PyEmits, a python package for easy manipulation in time-series data. Time-series data is very common in real life.
- Engineering
- FSI industry (Financial Services Industry)
- FMCG (Fast Moving Consumer Good)
Data scientist's work consists of:
- forecasting
- prediction/simulation
- data prepration
- cleansing
- anomaly detection
- descriptive data analysis/exploratory data analysis
each new business unit shall build the following wheels again and again
- data pipeline
- extraction
- transformation
- cleansing
- feature engineering
- remove outliers
- AI landing for prediction, forecasting
- write it back to database
- ml framework
- multiple model training
- multiple model prediction
- kfold validation
- anomaly detection
- forecasting
- deep learning model in easy way
- ensemble modelling
- exploratory data analysis
- descriptive data analysis
- ...
That's why I create this project, also for fun. haha
This project is under active development, free to use (Apache 2.0) I am happy to see anyone can contribute for more advancement on features
Install
pip install pyemits
Features highlight
- Easy training
import numpy as np
from pyemits.core.ml.regression.trainer import RegTrainer, RegressionDataModel
X = np.random.randint(1, 100, size=(1000, 10))
y = np.random.randint(1, 100, size=(1000, 1))
raw_data_model = RegressionDataModel(X, y)
trainer = RegTrainer(['XGBoost'], [None], raw_data_model)
trainer.fit()
- Accept neural network as model
import numpy as np
from pyemits.core.ml.regression.trainer import RegTrainer, RegressionDataModel
from pyemits.core.ml.regression.nn import KerasWrapper
X = np.random.randint(1, 100, size=(1000, 10, 10))
y = np.random.randint(1, 100, size=(1000, 4))
keras_lstm_model = KerasWrapper.from_simple_lstm_model((10, 10), 4)
raw_data_model = RegressionDataModel(X, y)
trainer = RegTrainer([keras_lstm_model], [None], raw_data_model)
trainer.fit()
also keep flexibility on customized model
import numpy as np
from pyemits.core.ml.regression.trainer import RegTrainer, RegressionDataModel
from pyemits.core.ml.regression.nn import KerasWrapper
X = np.random.randint(1, 100, size=(1000, 10, 10))

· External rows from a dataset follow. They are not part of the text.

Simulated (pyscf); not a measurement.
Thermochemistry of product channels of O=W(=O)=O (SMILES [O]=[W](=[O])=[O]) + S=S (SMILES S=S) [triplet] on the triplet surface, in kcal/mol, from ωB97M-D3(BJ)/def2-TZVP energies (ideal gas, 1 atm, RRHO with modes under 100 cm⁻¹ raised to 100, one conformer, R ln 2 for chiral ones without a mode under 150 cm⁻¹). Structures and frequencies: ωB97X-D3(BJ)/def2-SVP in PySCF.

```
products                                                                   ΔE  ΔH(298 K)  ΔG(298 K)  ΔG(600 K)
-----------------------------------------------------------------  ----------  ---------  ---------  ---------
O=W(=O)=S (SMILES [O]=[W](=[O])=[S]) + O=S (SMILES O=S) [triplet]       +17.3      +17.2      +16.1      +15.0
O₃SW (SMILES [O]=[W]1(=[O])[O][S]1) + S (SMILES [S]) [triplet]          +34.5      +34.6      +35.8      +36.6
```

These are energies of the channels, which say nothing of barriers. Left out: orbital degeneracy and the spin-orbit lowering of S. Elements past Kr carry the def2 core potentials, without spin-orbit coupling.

y = np.random.randint(1, 100, size=(1000, 4))
from keras.layers import Dense, Dropout, LSTM
from keras import Sequential
model = Sequential()
model.add(LSTM(128,
activation='softmax',
input_shape=(10, 10),
))
model.add(Dropout(0.1))
model.add(Dense(4))
model.compile(loss='mse', optimizer='adam', metrics=['mse'])
keras_lstm_model = KerasWrapper(model, nickname='LSTM')
raw_data_model = RegressionDataModel(X, y)
trainer = RegTrainer([keras_lstm_model], [None], raw_data_model)
trainer.fit()
or attach it in algo config
import numpy as np
from pyemits.core.ml.regression.trainer import RegTrainer, RegressionDataModel
from pyemits.core.ml.regression.nn import KerasWrapper
from pyemits.common.config_model import KerasSequentialConfig
X = np.random.randint(1, 100, size=(1000, 10, 10))
y = np.random.randint(1, 100, size=(1000, 4))
from keras.layers import Dense, Dropout, LSTM
from keras import Sequential
keras_lstm_model = KerasWrapper(nickname='LSTM')
config = KerasSequentialConfig(layer=[LSTM(128,
activation='softmax',
input_shape=(10, 10),
),
Dropout(0.1),
Dense(4)],
compile=dict(loss='mse', optimizer='adam', metrics=['mse']))
raw_data_model = RegressionDataModel(X, y)
trainer = RegTrainer([keras_lstm_model],
[config],
raw_data_model,
{'fit_config' : [dict(epochs=10, batch_size=32)]})
trainer.fit()
PyTorch, MXNet under development you can leave me a message if you want to contribute
- MultiOutput training
import numpy as np
from pyemits.core.ml.regression.trainer import RegressionDataModel, MultiOutputRegTrainer
from pyemits.core.preprocessing.splitting import SlidingWindowSplitter
X = np.random.randint(1, 100, size=(10000, 1))
y = np.random.randint(1, 100, size=(10000, 1))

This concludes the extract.